Rick Wysocki
In 2020, my article “Disidentification and Documentation: LGBTQ Records as Emergent, Entangled Rhetoric” was published by Rhetoric Review, a leading academic peer-reviewed journal in the field of rhetoric studies. This article, which drew on my dissertation research, demonstrates my interest in documentation practices and their effects on activism. In this piece, I use theories of rhetoric and communication as well as media studies scholarship, exploring the creation of an LGTBTQ archive.
Like much of academic scholarship, the article sits behind a paywall. Nonetheless, I’ve included a link to the piece. Additionally, you can read the abstract below.

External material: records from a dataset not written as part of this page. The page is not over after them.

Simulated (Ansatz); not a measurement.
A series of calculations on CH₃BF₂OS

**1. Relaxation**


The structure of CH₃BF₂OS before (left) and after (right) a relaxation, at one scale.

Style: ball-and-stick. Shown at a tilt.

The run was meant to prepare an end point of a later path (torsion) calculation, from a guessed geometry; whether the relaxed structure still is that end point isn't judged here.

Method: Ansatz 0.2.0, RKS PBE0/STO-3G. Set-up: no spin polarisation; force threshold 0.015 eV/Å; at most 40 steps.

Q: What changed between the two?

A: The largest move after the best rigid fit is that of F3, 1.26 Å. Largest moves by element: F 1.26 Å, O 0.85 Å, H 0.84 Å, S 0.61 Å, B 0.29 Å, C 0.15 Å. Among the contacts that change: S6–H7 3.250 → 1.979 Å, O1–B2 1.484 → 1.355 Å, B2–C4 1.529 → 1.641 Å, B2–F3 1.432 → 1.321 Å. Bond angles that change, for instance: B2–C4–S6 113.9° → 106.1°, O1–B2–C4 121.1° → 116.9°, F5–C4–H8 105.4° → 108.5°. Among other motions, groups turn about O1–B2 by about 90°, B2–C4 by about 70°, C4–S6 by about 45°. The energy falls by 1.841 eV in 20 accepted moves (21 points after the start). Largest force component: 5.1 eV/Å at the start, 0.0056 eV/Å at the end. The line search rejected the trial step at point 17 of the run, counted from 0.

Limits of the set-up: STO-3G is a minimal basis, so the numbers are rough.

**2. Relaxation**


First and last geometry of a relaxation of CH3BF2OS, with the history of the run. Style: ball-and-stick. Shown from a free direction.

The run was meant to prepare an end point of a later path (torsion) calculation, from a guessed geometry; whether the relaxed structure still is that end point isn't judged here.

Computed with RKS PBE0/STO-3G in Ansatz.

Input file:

Link: https://www.tandfonline.com/doi/abs/10.1080/07350198.2020.1727101
This article engages archival and oral history research to explore the documentation practices of Gays and Lesbians United for Equality (GLUE), a lesbian and gay organization active in Louisville during the 1980s and 1990s, and their effects on the production of an LGBTQ archive by local activist David Williams. I demonstrate one way of considering the rhetoricity of archives by attending to the situated rhetorical production of materials that comprise them, exploring the relationships between GLUE’s motivated production of organizational documents and the material made available to Williams’s archive. Organizationally, GLUE could not directly engage in explicitly political activity, leading to rhetorical decisions about what to include in organizational documents. These rhetorical performances, as circulated in GLUE’s documents, reflect complicated rhetorical strategies of what Jose Estéban Muñoz calls disidentification with politics.